Currently, on average, the nation of Antigua requires approximately 7 million imperial gallons a day. Three types of water sources are used in water production in Antigua; the sea, surface water and ground water. The sea is all around the Island, surface water is from rain which gathers in ponds and dams, and ground water from deep within the earth, accessed through wells.
The breakdown of the daily production is as follows:
Please note that the capacities listed are know as the “installed capacity” which is the maximum capacity possible once all conditions are favourable. Factors such as sea conditions and the age of the plant can affect the actually production capacity.
Reverse Osmosis Plants
- The APUA Crabbs RO Plant – 3.1 million imperial gallons
- The APUA Camp Blizzard Plant – 600,000 imperial gallons
- The Ffryes Beach Reverse Osmosis Plant – 600,000 imperial gallons
- The Pigeon Point RO Plant – 330,000 imperial gallons
- The Ivan Rodrigues RO Plant – 1.6 million imperial gallons
Water Treatment Plants
- Delapps Water Treatment Plant – 1.5 million imperial gallons
- Bendals Water Treatment Plant – 700,000 imperial gallons
- Well fields – 400,000 imperial gallons
APUA, rising to the increased need for water in Antigua has been expanding production capacity over the years. The newest additions to the water production system is the expansion of the Ffryes RO plant producing an additional 300,000 plus imperial gallons.

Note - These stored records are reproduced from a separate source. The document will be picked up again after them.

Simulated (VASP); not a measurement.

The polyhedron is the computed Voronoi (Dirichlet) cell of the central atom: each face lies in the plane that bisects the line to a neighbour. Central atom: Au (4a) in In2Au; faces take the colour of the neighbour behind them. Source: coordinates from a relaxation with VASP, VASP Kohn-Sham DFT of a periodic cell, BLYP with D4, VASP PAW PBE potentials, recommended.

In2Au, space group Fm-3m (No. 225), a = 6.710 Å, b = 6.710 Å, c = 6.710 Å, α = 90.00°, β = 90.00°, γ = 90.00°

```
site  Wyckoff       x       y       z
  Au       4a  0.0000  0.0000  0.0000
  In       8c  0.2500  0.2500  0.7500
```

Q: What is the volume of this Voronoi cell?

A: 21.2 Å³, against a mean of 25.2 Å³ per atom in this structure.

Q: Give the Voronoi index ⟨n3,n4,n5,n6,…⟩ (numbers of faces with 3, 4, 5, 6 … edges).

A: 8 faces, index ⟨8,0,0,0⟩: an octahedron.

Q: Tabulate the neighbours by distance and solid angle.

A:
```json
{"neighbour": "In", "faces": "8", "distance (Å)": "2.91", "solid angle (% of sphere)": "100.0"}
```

Formerly, APUA had an agreement with Eneserve (now known as Sembcorp) to produce a minimum of 3.1 million imperial gallons. This agreement was originally signed in 1992 at a time when APUA did not have the technical abilities to operate a Reverse Osmosis Plant. The Authority has since over the past decade been able to upgrade its technical staff and abilities to install and operate reverse osmosis plants. Producing water via reverse osmosis is a costly venture which requires a large amount of electricity. APUA relies on surface and ground water as much as possible given the inexpensive nature of its production. As a drought prone island, relying on surface and ground water often becomes difficult, this creates the need for reverse osmosis.